Born At Sea
A couple of weeks ago, a television commercial by Ancestry caught my attention. The actor wondered why his grandparents never mentioned they lived next door to the Wright brothers. How could that fact, amongst all others, never have been discussed? The wonderment in his voice was great. All the family stories he had heard didn’t include that one little fact. I felt the same way when a cousin revealed she was retired from the CIA. The point of her story was that she was retired. What astounded me, of all things discussed and not discussed during dinner table conversation, was the fact that she worked for the CIA. Another friend’s mom worked for the Pinkerton Company for heavens sake! The Wright brothers commercial makes me smile to think of all the possibilities and unknown facts waiting to be discovered….
Stories or Myths – Fact or Fiction
Last night a different Ancestry commercial appeared about a man whose relative was said to have been born on the boat on the way to America. The family story had been handed down for some time, perhaps a couple generations. He found a census which revealed this relative was born in Poland and the regret in his voice over the loss of the story was sad. What was even worse, was that from one source, one I use nearly every day, he was ready to discount the whole “born on the boat” story. I wanted to stand up and shout, it’s only one source, get corroborating evidence from other sources or at least other census decades. I found myself looking around his shoulder to see the computer screen printout. I wanted to help him check it out further. The story could still be true.

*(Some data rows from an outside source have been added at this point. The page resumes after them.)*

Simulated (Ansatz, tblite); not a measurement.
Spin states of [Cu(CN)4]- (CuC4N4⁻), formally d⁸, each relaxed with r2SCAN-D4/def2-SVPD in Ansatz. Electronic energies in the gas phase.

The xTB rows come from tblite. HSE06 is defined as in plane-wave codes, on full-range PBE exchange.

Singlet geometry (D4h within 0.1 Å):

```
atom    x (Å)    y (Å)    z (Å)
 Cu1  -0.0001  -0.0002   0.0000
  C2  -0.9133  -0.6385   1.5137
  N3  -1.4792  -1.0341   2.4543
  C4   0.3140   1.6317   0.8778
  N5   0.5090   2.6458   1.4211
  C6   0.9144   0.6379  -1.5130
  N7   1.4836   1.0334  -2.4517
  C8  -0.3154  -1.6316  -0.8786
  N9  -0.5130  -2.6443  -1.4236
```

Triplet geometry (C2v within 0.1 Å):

The census is a wonderful tool, I try valiantly to find every single census a relative could have been in, if only to compare the answers. However, birthplaces are notoriously incorrect, due partly from the copying aspect of the job. After the enumerator finished his district, he copied one copy for the state and one copy for the feds and kept the original or a copy in the local arena. The use of ditto marks or a stamp that says Pennsylvania really cut down on the time involved in copying. This copying adds a level of mistakes, especially in the repetitive questions/answers, m for male, w for white, d for daughter, s for son. It’s like taking a test with bubble spot answers, fine as long as you don’t get off track. I can’t begin to count the times, the sex of a child is wrong, or the relationship daughter vs. son is wrong, or if a child in the middle is skipped and all the dates are then one line off. Sometimes, the informant said the wrong things, sometimes the enumerator interpreted and wrote down the wrong answers and sometimes the copyist, who may or may not have been the enumerator, got off track. The census is not infallible.
The issue of statelessness, possible fear of government reprisals, may have prevented the subjects from telling the truth to the enumerators about birthplaces. The Reading Eagle had an article about a birth on the ocean just outside Naples, a child born to Hilde Brenndorfer Lynn and her American husband, Alfred Richard Lynn.
Reading Eagle, 3 Aug. 1951, pp.1,21, (Reading, Berks Co., Pa.), First Child Born Aboard New U. S. Ship is available from the Google News Archives.
The U. S. Department of State, Foreign Affairs Manual Volume 7 – Consular Affairs has quite a bit of information about births not on American soil, on high seas and in the air. I am not even certain how the truth could be shaded during any specific immigration time, but I can imagine that if there were specific laws on the subject, someone would try to get around them.
Do not believe or disbelieve the place of birth by evaluating one census return. If it appears I have slammed census takers from here to eternity and back, please check out this 1850 federal census for District Nineteen, Edgar Co., Illinois.
Why does this source seem more reliable?
- There is more specificity.
- There are more different answers.
Before I accepted any of those answers as gospel truth, I would check the rest of the census decades. I know a large migration took place from the Holston Valley in Sullivan Co., Tennessee and Washington Co., Virginia to Edgar and Coles Counties in Illinois around 1833. That makes me suspect the eldest child of family 972, listed as William K. Laughlin jr. born ca. 1832 in Edgar Co., Illinois. G. W. Rives the enumerator, bless his heart added too much data. He included the county name instead of simply the state. Evaluate the source and compare it to others.